State House candidate discusses bipartisanship at Lincoln Day Dinner
When state Sen. John Sullivan announced that he would not seek re-election after 14 years of representing western Illinois' 47th District, former state Rep. Jil Tracy was spurred by her peers to run for his seat.
"I had been asked by a lot of people to consider running for the state when it was announced, and I gave it a lot of thought," Tracy told the West Central Reporter. "I still want to see some long-term solutions to our state's fiscal crisis, and so I felt like I had some skills, and I knew the area of the 47th District and their issues, and I had a lot to offer (in representing) them."
Tracy has fond memories working with Sullivan, providing an example of what effective bipartisanship looks like.
"Much of the time I was in the House, I worked very closely with Sen. Sullivan, and I think we accomplished quite a bit for West Central Illinois in that regard because we did work together very well and had a great respect for each other," Tracy said. "I thought he understood the issues, and in some of those instances, (we were) on the same page. So I have a great respect for John and his family, and I wish him well; and I understand that at some point, there is a time to step back from public service. I think he had a very good tenure for West Central Illinois."
On whether her experience with bipartanship can extend across both parties, Tracy believes that Democrats and Republican can work together as long as their is an agreement on what is the "root problem" in their state.
"I think we are absolutely in a crisis; and if we look at the root cause of why we are losing jobs, it is because we aren't an employer-friendly state anymore," Tracy said. "Working on workmen's compensation in the House, you ask employers what are the big obstacles they have of doing business in Illinois and they will tell you that they find there is a very high cost of doing business and it relates to worker's compensation rate, their unemployment insurance rate and they see that they are not competitive with the neighboring states. I think everyone recognizes the end problem -- that we have a fiscal crisis -- but if we look at the root problem, then I think we will be able to work together."
Tracy recently attended her party's annual Lincoln Day Dinner, which is also referred to as the "Lincoln-Reagan Dinner."
"The idea (is) that Lincoln was one of our foremost presidents and likewise was a Republican in the early days of the Republican party and our values and principles very much reflect that of Abraham Lincoln," Tracy said. "We are proud to have him as our (namesake) for the Republican party, same as [Ronald] Reagan; that's why we celebrate it as Lincoln-Reagan. (The event is) usually around the time of the primary, so it is a very good time for Republicans to get together and celebrate those principles and reflect on them and kind of get us geared up to get into the election cycle."
As for what she'd like to tackle if she wins in November, Tracy says, in addition to updating infrastructure, she is focused on using her legal background to her advantage.

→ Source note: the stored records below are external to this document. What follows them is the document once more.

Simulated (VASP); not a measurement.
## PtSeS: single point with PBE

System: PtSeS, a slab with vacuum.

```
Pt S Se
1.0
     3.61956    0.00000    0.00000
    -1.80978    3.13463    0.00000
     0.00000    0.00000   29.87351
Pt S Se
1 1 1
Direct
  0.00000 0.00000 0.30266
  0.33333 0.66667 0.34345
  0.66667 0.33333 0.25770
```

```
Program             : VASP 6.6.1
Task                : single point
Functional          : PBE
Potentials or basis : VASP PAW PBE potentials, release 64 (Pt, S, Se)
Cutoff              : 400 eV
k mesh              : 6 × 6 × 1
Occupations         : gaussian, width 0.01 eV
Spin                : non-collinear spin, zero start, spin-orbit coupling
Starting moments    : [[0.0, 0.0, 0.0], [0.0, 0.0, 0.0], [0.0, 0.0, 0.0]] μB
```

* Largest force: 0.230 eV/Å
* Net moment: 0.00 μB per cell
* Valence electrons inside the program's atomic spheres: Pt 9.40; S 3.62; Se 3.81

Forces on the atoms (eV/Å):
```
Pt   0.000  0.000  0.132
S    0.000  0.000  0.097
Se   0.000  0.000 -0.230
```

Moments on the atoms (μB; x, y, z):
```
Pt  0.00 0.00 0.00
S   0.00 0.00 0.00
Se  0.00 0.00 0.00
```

"As a lawyer, I know that workmen's compensation rate needs true reform," Tracy said. "I'm going to continue to work on those. I'm on the Labor and Law Committee as a spokesperson and I very much want to keep working in those areas because I think they are the root problems of why we are losing quality jobs in Illinois. If we get this fiscal crisis in place and now we get our economy turned around in Illinois where are national revenue flow is improved, then we will be able to fund our public education. We will be able fund higher education and then everything will fall in to place."